On 02/07/2011 11:34 AM, Andrew Dunstan wrote:


On 02/04/2011 05:49 AM, Itagaki Takahiro wrote:
Here is a demonstration to support jagged input files. It's a patch
on the latest patch. The new added API is:

   bool NextLineCopyFrom(
         [IN] CopyState cstate,
         [OUT] char ***fields, [OUT] int *nfields, [OUT] Oid *tupleOid)

It just returns separated fields in the next line. Fortunately, I need
no extra code for it because it is just extracted from NextCopyFrom().

I'm willing to include the change into copy APIs,
but we still have a few issues. See below.
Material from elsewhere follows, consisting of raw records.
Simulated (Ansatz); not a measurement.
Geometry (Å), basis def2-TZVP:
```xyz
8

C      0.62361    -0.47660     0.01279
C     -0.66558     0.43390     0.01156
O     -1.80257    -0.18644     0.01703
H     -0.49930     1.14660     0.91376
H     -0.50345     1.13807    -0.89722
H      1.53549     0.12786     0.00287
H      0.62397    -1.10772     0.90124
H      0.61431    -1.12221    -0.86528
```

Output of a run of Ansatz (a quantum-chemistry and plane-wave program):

I've looked at this, and I think it will do what I want. I haven't had time to play with it, although I hope to soon. AIUI, it basically hands back the raw parsed strings to the user, who then has the responsibility of constructing Datum and Nulls arrays to form the tuple. That should be all I need. So +1 from me for including it. In fact, +10. And many thanks.


I think we need a better name though. NextCopyFromRawFields maybe.


Here is a patch against the latest revision of file_fdw to exercise this API. It includes some regression tests, and I think apart from one or two small details plus a requirement for documentation, is complete.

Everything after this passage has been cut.